Counterexample: relatively closed subset in A but not in the whole metric space

Question

I understand that if A is open in the metric space (M,d), then for any $G \subset A$ we have that G is open in A iff G is open in M. But if we replace the word "open" with "closed", I don't believe it's true. I'm trying to find a counterexample using a subset of $\mathbb{R}$, to no avail.

Answer 1

The definition of $G$ being closed in $A$ means that $G$ contains all its limit points (that are in $A$), whereas the definition of $G$ being closed in $M$ means that $G$ contains all it limit points (in $M$).

So to find a counter-example we need a set $G$ that has limit points that are not in $A$ but of all the limit points that are in $A$ are in $G$.

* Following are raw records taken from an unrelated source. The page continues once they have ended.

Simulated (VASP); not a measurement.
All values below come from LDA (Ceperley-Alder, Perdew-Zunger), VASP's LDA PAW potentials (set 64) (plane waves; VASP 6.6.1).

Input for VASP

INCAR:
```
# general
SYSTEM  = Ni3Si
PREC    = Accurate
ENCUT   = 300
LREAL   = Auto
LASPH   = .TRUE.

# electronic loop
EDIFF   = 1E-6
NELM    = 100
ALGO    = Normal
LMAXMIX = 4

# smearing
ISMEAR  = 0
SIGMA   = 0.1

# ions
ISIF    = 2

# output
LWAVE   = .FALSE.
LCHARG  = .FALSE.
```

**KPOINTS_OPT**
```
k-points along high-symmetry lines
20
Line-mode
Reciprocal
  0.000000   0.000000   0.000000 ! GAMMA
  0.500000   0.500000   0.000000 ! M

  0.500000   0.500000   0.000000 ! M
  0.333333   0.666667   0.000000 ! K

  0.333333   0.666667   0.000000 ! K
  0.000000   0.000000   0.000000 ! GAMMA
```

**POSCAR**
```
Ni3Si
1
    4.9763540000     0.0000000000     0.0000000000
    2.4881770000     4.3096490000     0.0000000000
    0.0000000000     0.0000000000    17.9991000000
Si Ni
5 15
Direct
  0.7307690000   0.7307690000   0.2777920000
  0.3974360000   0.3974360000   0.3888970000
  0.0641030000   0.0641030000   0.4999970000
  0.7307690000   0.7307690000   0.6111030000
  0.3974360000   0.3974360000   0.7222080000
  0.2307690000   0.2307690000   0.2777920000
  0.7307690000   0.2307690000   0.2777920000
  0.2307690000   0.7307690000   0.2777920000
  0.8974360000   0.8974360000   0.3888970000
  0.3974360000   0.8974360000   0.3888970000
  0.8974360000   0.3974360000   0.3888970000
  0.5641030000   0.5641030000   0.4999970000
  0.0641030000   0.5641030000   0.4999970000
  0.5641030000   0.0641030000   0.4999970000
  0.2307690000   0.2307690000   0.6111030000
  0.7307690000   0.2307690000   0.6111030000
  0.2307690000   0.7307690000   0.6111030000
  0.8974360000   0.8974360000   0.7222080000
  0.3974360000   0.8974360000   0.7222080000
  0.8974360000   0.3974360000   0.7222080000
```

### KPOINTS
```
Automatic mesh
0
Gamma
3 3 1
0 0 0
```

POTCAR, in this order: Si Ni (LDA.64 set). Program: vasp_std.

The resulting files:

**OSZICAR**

So let's take a case where $G$ is not closed. Let's say $G= (0,1)$. It has limit points $0, 1$ and all the points $(0,1)$. $0$ and $1$ are not in $G$ so if $0,1$ are not in $A$ we will be fine. The points $x: 0 < x < 1$ are all in $G$ so $(0,1)\subset A$ but $0,1 \not \in A$ will be good.

SO if $A = (0,1)$ then $G=(0,1) \subset A$ is closed in $A$.

For a less trivial example so $A = (0,1) \cup (2,3)$. $G=(0,1)$ is closed in $A$.

For a more subtle case. If $G = [0,1)$ then $G$ has all its limit points except $1$ in $G$. If $1\not \in A$ and $G\subset A$ and $A $ is open this will work. Let $A = \mathbb R\setminus \{1\}$. Then $G$ is closed in $A$ but not in $\mathbb R$.

Answer 2

If $A$ is closed in $M$ then $B \subseteq A$ is closed in $A$ iff $B$ is closed in $M$. This is immediate from the definition of the subspace topology, and holds in all spaces, not just metric ones.